Multiple FileSystemWatchers a good idea? - c#

I'm writing a mini editor component that is much like Notepad++ or UltraEdit that needs to monitor the files the users open - its a bit slimy, but thats the way it needs to be.
Is it wise to use multiple instances of FileSystemWatcher to monitor the open files - again like Notepad++ or UltraEdit or is there a better way to manage these?
They'll be properly disposed once the document has been closed.
Sorry, one other thing, would it be wiser to create a generic FileSystemWatcher for the drive and monitor that, then only show them a message to reload the file once I know its the right file? Or is that retarted?

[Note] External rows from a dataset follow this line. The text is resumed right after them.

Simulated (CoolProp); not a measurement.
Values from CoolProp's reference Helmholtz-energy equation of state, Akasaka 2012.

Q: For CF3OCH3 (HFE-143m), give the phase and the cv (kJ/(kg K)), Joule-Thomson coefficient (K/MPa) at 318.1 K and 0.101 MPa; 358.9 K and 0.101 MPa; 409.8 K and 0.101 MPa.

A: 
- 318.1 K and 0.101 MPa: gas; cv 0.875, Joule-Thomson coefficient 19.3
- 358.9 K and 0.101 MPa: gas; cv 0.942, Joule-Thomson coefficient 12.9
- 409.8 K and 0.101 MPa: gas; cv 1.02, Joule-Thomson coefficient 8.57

You're not going to run into problems with multiple FileSystemWatchers, and there really isn't any other way to pull this off.
For performance, just be sure to specify as narrow filters as you can get away with.

FileSystemWatcher have a drawback, it locks watched folder, so, for example, if you are watching file on removable storage, it prevent "safe device removal".
You can try using Shell Notifications via SHChangeNotifyRegister. In this case you will have one entry point for all changes (or several if you want to), but in this case you will need some native shell interop.

It depends on the likely use cases.
If a user is going to open several files in the same directory and likely not modify anything else a single watcher for that directory may be less onerous than one per file if the number of files is large.
The only way you will find out is by benchmarking. Certainly doing one per file makes the lifespan of the watcher much simpler so that should be your first approach. Note that the watchers fire their events on a system thread pool, so multiple watchers can fire at the same time (something that may influence you design)
I certainly wouldn't do a watcher per drive, you will cause far more effort that way even with aggressive filtering.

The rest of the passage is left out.